Merger He Wrote

Analysis/Commentary

Can an intelligent, sophisticated search technology escape the current Internet-only business shakeout? Merger -- or, more precisely, partnering -- might be the key.

Ask Jeeves at Ask.com has been growing and struggling for three years now. It grows because it has a useful product, a natural language database system that answers plain language questions, rather than fetching everything remotely euphonious.

With its trademark butler, Jeeves, the software allows Net searchers to hone down relevant data. It performs a combination of natural language structure analysis (it asks itself what is the verb, subject, and object of a query), creates a repository of structured information (data mining), and adds editorial fine-tuning. Real people do spot checks to find out whether search answers are appropriate. The software also filters itself to determine the angle or gist of a query before attempting a second or third reply. In a sense, it learns.

Ask Jeeves runs its own site, as well as providing search technology for portals or infomediaries like Ford, Dell, and Martha Stewart. Based in Emeryville, Calif., it boasts 4 million questions answered each day and over 100 corporate customers. Jeeves makes money by leasing out its technology and selling advertisements on its site.

But artificial intelligence technology doesn't always impress Wall Street or the venture capital partnerships in California. Analysts and entrepreneurs prefer to examine income statements and quarterly filings. They want to see profits. This is part of the reason Jeeves laid off a quarter of its 640 staff members earlier this month.

Meanwhile, another company also struggles to make good its promises. Harvard.net of Boston, originally a digital ISP, recently turned its business around, and laid off 280 of its 480 employees. (In recent months, DSL stocks have plummeted.)

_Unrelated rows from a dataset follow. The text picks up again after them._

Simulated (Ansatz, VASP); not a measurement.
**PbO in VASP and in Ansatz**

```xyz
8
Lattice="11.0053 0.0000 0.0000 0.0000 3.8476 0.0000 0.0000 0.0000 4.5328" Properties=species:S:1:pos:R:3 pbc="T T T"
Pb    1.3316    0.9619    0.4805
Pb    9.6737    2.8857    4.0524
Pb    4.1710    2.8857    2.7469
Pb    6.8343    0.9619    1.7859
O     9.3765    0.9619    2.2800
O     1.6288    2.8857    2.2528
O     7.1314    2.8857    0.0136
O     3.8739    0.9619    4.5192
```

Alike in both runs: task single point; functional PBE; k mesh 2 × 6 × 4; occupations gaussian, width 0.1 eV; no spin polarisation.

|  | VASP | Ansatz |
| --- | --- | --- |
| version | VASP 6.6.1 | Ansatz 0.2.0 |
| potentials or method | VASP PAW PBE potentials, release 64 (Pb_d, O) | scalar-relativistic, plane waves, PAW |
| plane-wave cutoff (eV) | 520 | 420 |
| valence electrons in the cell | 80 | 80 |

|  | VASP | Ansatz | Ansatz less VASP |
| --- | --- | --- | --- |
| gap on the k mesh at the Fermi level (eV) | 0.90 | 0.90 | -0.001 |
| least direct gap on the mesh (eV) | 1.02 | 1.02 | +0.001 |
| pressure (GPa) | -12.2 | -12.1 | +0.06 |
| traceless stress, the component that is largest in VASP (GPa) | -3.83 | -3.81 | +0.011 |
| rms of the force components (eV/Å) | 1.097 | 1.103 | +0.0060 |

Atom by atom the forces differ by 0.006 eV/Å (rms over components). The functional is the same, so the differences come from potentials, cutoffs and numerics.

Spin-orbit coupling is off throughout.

What's a pair of well-funded but beleaguered companies to do in times of technology stock collapse? Jeeves decided to bring Harvard.net in as a partner, while Harvard abandoned DSL and turned to web hosting for Jeeves. Jeeves will do what it does best -- sell software to customers and run advertising -- while Harvard guarantees security, high bandwidth, and 24 hour state-of-the-art switching and web page serving. Harvard will handle a third of Jeeves traffic, and help in the "business solutions" (software leasing) side of Jeeves business. It will also drop all of its 2,000 DSL customers.

As the little drama plays out, the prime suspect may well have plotted the caper -- with some hardware assistance from Harvard. But time will tell whether both escape the law of diminishing returns.